Jazz drummer Warren “Trae” Crudup III has a month-long residency at Sotto, on 14th Street. (Thomas Sayers Ellis)

The drumming of Warren “Trae” Crudup III sounds like fresh firecrackers, but it ultimately feels ceremonial, and here’s why. He grew up keeping time in church, then in his high school marching band, then in a teenage go-go troupe called Pitch Black and, more recently, alongside the poet Thomas Sayers Ellis, saxophonists James Brandon Lewis and Brian Settles, among other citizens of jazzland.

But Crudup says he’s still searching for his own place in the universe. “If anything, I’m trying to know who I am through the drums,” he says. “I’m trying to find a wave or a frequency that already exists.”
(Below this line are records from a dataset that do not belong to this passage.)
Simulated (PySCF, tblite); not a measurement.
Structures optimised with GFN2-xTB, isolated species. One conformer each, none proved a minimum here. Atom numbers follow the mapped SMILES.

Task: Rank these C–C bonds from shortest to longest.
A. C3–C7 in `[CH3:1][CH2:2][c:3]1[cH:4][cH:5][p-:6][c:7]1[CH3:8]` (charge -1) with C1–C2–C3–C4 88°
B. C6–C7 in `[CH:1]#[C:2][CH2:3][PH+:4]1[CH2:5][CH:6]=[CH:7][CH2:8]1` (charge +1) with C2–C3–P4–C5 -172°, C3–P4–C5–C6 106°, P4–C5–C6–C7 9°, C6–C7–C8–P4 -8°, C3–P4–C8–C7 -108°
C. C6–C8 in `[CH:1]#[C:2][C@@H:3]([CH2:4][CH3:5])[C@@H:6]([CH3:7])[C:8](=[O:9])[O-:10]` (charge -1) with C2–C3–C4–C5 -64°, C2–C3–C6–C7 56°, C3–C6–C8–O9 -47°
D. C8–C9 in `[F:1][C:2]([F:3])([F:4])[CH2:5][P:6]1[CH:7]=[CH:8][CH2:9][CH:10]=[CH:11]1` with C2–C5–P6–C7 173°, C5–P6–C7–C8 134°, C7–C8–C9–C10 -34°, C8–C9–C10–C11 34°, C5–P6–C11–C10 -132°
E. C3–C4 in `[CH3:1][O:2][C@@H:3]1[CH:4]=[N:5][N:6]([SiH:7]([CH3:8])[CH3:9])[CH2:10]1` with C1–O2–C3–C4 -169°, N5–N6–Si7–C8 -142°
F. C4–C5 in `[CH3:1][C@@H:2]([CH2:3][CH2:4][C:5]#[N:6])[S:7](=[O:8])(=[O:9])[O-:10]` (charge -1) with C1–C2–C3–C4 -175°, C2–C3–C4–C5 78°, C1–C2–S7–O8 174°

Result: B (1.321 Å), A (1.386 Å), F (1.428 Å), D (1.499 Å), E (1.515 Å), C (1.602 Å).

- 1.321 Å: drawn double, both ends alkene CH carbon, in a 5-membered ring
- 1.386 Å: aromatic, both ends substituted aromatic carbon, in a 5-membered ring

Ask him about neighboring frequencies and he’ll cite the polyrhythmic gusto of Elvin Jones, the cardiac cadences of Milford Graves and the proud wallop of Paul “Buggy” Edwards, the drummer for go-go idols Backyard Band. But Crudup says that whenever he’s improvising on the bandstand, his heroes leave him alone and his brain goes blank. “I need to make myself a clean vessel for information to come through,” he says. “I have to come from a place of selflessness to allow myself to present that information as pure as possible.”

Crudup is in the middle of a month-long residency at Sotto, and during the opening night jam session a couple of weeks back, there was no denying that the “pure information” he was channeling still sounded funky and low-down. Even his most lucid grooves were crammed with extra gestures — nasty little booms and cracks that seemed to be announcing a more beautiful cosmic truth. If you don’t get dirty, you can’t get clean.

Show: June 12, 19 and 26 at 8 p.m. at Sotto, 1610 14th St. NW. Free.